Behavior of Precast Concrete Cladding in Extreme Wind Loads

Hazard Type: Extreme loads (natural, man-made, accidental)
2014 Student Participant: Toddrick Brown, Civil Engineering, Prairie View A&M University

Precast cladding or curtain walls are the most common use of precast concrete for building envelopes (Gaudette 2009). Common cladding units include wall panels, window wall units, spandrels, mullions, and column covers. They do not transfer vertical loads but simply enclose the space, and are only designed to resist wind (occurring naturally), seismic forces, and their own self weight. However, cladding connections to the main structural framing can allow the cladding system to carry additional loads (Gaiotti and Smith 2003). In this project, a theoretical research approach will be used to investigate the cladding-framing interaction. The following research tasks will be undertaken: (1) Review the current precast cladding design methodology from relevant standards (Euro Code 2 2006, PCI 2007). Both U.S. and European techniques will be explored; (2) Select a typical medium height building with a moment resisting framing system and typical precast concrete cladding with a decorative stone facing and a separating air. The panels will be full-story high, and connected to the structural frame by steel haunch bearing connections; (3) Perform basic finite element analysis for a building located in Valencia, using the software RISA 3D, with only dead loads, live loads and expected design wind loads (RISA is currently the most widely used structural analysis/design program in the world); (4) Compare the loads and deflections carried by the main framing system and the cladding for two cases: with cladding-framing interaction and without such interaction; and (5) Evaluate the effect of the modified loads for the real life interaction case on the design of the cladding and the framing system.

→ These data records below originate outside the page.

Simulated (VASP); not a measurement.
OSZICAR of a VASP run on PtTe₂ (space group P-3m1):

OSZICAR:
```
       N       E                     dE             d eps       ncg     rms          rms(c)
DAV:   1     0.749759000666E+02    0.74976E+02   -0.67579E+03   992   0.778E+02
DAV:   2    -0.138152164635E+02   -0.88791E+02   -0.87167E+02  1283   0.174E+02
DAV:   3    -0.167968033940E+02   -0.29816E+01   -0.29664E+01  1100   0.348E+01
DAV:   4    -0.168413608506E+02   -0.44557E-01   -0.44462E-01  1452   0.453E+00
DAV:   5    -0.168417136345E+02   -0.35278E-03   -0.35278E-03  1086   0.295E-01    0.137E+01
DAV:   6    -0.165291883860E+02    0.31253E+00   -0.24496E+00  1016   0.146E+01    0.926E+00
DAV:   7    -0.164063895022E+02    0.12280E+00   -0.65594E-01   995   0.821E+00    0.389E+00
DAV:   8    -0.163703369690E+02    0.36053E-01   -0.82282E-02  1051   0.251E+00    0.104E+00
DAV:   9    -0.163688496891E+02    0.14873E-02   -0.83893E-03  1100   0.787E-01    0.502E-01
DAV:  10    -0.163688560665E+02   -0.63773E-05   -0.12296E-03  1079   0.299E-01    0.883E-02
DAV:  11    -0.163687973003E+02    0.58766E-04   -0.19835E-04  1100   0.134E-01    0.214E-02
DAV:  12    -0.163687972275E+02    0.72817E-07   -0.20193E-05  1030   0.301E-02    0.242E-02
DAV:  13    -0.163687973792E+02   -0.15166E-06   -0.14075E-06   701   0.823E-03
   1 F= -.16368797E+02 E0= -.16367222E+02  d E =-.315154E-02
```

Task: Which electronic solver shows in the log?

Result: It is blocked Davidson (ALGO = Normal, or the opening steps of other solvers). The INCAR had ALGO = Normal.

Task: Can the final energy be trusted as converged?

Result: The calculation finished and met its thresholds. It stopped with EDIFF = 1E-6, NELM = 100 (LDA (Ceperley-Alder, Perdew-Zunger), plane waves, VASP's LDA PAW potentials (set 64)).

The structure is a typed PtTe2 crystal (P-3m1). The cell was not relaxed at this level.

Fire Resistance of Building Elements

Hazard Type: Fire (natural, man-made, accidental)
2014 Student Participant: Toul Deguia-Crammer, Pre-Engineering, Lone Star College

This project is designed to improve the student’s knowledge on the behavior of different construction products and elements subjected to fire. Fire can be caused naturally (wildfire), deliberately (arson) or accidentally. These products are: doors, load bearing elements (beams, columns, roofs, ceilings), non-load bearing elements (walls, ceilings, curtain walling), service installations, mortars, and protective coatings. The student will undertake the following research tasks: (1) Review relevant technical standards for fire resistance test, fire classification of construction products and building elements, fire resistance test for non-load bearing elements, fire resistance test for load-bearing elements, fire resistance and smoke control test for door, shutter, and openable windows, assemblies and elements of building hardware, tests for service installations, and tests for determining the fire resistance of structural members; (2) Learn experimental and analytic methods to assess the fire resistance for products/elements used in construction. The test method used will be based on requirements specified in European standards for configuring the test sample, preparing supporting construction (rigid or flexible) for samples, instrumentation with thermocouples, extensometers, and testing with the specified fire curves generated through a furnace, and measuring all relevant parameters (EN 13631-1 2005); (3) Develop new test methods for fire design, taking into account the variables in a fire situation; and (4) Use software application based on CFD (computational fluid dynamics) to assess the fire resistance of the buildings or others constructions. These applications are based on computational model simulation of fire, using random methods to introduce the variables in the mathematical functions. Specifically, the student shall use the ATENA software program used for fire analysis of concrete elements (Cevenka Consulting 2012).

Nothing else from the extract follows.